A team of divers have discovered 168 bottles of champagne in a shipwreck that was resting in the bottom of Baltic Sea in 2010, they then brought the champagne to the surface and tasted one and realized that they are more than 100 years old.
A team of scientist wants to understand what the bottles really contained, and how does it taste, whether it taste similar to the like the champagne we have today.
The scientist tested the drink to find out its chemical composition and how does it taste, and they found that the champagne produced in 19th century tastes similar to the modern day champagne.
Philippe Jeandet, a scientist at the University of Reims Champagne-Ardenne in France and one of the member involved in the study said that he and other team members believed that the 170 year old champagne would have different taste than the modern day champagne, but they discovered that it is similar to today’s wine.
The researchers have compared three different champagnes chemical composition which are discovered from the shipwreck.
They say that the drinks were made around 1840 and 1841. They then compared the champagne with the three sample of Veuve Clicquot produced in 1955, 1980 and one from 2011.

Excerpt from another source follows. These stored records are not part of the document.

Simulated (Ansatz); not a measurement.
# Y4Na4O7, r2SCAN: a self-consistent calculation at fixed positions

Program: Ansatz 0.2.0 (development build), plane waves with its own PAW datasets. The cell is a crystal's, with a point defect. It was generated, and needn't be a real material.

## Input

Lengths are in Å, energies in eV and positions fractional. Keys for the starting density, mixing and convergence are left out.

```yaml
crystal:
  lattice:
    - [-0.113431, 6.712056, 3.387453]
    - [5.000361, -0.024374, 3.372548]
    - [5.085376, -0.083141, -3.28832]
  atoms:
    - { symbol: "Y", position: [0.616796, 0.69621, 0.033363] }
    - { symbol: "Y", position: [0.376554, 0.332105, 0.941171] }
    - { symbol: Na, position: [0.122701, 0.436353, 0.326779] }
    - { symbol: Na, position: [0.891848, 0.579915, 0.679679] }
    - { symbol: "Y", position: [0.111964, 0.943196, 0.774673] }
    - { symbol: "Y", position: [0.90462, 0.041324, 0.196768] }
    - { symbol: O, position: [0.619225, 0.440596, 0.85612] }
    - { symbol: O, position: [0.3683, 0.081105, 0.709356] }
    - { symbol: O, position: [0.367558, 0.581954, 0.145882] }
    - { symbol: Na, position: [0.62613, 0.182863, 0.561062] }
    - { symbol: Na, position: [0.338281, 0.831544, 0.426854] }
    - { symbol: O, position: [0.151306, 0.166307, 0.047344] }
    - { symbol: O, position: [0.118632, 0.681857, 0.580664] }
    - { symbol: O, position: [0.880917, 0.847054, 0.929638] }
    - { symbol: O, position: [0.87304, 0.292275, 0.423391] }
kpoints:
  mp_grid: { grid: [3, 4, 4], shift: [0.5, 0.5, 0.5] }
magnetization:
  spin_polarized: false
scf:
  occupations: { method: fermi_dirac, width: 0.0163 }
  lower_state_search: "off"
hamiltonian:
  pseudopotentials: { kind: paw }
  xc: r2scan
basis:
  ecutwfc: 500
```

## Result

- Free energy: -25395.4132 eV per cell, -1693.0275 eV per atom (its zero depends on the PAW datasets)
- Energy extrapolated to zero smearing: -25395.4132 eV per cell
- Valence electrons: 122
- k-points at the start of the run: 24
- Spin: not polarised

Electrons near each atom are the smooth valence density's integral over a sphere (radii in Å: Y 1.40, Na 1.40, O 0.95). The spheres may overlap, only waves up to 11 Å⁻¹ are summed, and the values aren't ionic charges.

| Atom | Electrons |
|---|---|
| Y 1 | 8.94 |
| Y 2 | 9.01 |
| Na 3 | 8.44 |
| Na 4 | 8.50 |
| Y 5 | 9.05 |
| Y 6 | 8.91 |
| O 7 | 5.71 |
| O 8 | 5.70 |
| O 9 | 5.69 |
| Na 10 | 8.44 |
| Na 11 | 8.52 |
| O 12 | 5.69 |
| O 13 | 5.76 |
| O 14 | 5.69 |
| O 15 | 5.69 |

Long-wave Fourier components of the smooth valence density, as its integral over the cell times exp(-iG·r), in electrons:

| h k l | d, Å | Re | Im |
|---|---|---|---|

The researcher were unaware of the details of the sunken ship, like where it came from , where it was sailing, this lack of information made difficult for the scientists to determine the origin and age of the champagne, but they have analyzed the engravings of the cork and found that it was produced by Veuve Clicquot Ponsardin, Juglar and Heidsieck.
The champagne rested at the bottom of the sea and had perfect storage conditions like optimal temperature of about 2 to 4 degrees, complete darkness.
Researchers found that champagne had more sugar then the modern ones.